The Client Relationship Model (CRM) got its start as a way to improve self-regulation in the financial services industry and ease the way for some controversial reforms. At this point, however, the actions of the self-regulatory organizations (SROs) may be complicating the CRM initiative for the very industry the SROs regulate, rather than simplifying them.

Securities regulators took years to nail down the details of the rules that have become known as CRM. Even now, the so-called CRM 2 rules (which focus on investment cost disclosure and fund performance reporting to clients) still aren’t final for most firms that deal with retail investors because the self-regulatory versions of CRM 2 — designed to harmonize with the rules of securities regulators — are still being finalized.

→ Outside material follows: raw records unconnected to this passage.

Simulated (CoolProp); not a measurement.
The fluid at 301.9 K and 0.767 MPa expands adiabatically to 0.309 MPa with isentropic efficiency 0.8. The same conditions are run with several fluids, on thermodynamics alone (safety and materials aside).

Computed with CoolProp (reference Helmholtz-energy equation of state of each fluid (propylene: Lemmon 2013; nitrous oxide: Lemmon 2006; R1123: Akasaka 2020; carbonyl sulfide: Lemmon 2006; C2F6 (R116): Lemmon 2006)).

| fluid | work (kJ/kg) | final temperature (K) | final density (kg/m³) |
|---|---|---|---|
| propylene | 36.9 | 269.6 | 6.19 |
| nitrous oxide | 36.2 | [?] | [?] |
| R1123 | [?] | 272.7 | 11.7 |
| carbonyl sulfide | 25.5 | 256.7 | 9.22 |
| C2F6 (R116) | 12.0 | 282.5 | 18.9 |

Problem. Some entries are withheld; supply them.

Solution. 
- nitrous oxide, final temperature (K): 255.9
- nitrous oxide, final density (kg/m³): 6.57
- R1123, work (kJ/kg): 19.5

The Canadian Securities Administrators (CSA) issued their final CRM 2 rules in March 2013, and the requirements these rules impose are being phased in, starting in July of last year, and running through July 2016. The simplest changes, such as pre-trade disclosure of charges, are to be implemented first. The most complex ones, including annual reporting of total investment costs and compensation, come into force last. During the phase in period, the industry’s self-regulatory organizations, the Investment Industry Regulatory Organization of Canada (IIROC) and the Mutual Fund Dealers Association of Canada (MFDA), have to come up with their own versions of these rules, which meet the CSA standards, but tailor some of the details to the business models of their members.

Once the SROs arrive at versions of the rules that satisfy the CSA, the dealers under their jurisdiction — the traditional brokerage firms and mutual fund dealers — will have to comply with the SROs’ rules. However, but they would be exempt from the CSA’s requirements. Getting to this point is proving to be easier said than done.

Late last year, IIROC published its full slate of proposed CRM 2 rules for comment, but with different comment periods for different rules. The comment period for rules coming into force in July 2014 is now past. The comment period for the rules coming into force in 2015 and 2016 ends April 10.

The MFDA is also taking a staged approach, although it covered the more straightforward requirements in one batch, in October 2013. It will publish the bigger, more complex changes in a second set of proposals due later this year, expected this summer.

The result is that firms governed by the SROs will have less time to meet the final requirements than the dealers and portfolio managers under direct securities commission oversight; or, if they try to get a jump on things, they risk spending time and money on systems, training, and other changes that may have to be revised again to conform to the final requirements. In other words, those investments may be wasted.

This concern prompted the industry trade group, the Investment Industry Association of Canada (IIAC) to request that the CSA give firms under SRO jurisdiction some assurance that they will be exempt from its version of the CRM 2 rules, and that they will only have to comply with requirements imposed by their respective SROs.

The IIAC acknowledges that its request is an unusual one, but says that the implementation of the CRM 2 rules represents “unusual circumstances,” and that giving firms certainty that they will only face one set of rules will allow them “to proceed toward successful implementation.”

Yet, while the IIAC made its request in mid-February (as part of its comment on the first phase of IIROC’s CRM 2 rules) it still hasn’t been given this assurance from the regulators, reports IIAC managing director, Barb Amsden.

All along, the CSA has indicated that it will exempt the SRO dealers from its version of the CRM 2 rules, provided that the requirements imposed by the SROs are “substantially harmonized” with the CSA’s requirements and are imposed at the same time as the CSA requirements.

It is certainly the SROs’ intention to ensure that the requirements are harmonized. Indeed, Lucy Becker, vice president public affairs at IIROC, says: “We believe our proposals are substantially harmonized with the CSA’s CRM rules.”

But, despite these repeated reassurances, firms regulated by the SROs are still seeking greater guarantees that only the SRO regimes will apply to them. It is widely assumed that the SROs and the CSA will eventually get on the same page; but, until they do, the technical details of the rules remain uncertain, and firms may naturally be reluctant to move forward with implementation.

“Especially when it comes to some of the bigger bills, you can’t go ahead, realistically, on the assumption that things aren’t going to change,” says Amsden.

The irony underlying all of this is that the CRM was created ostensibly to bring the SROs into the reform effort (then known as the Fair Dealing Model) to make it more industry friendly. Recently though, at least where CRM 2 is concerned, it’s been more frustrating than friendly.

This conclude the three-part series on part the Client Relationship Model and CRM 2.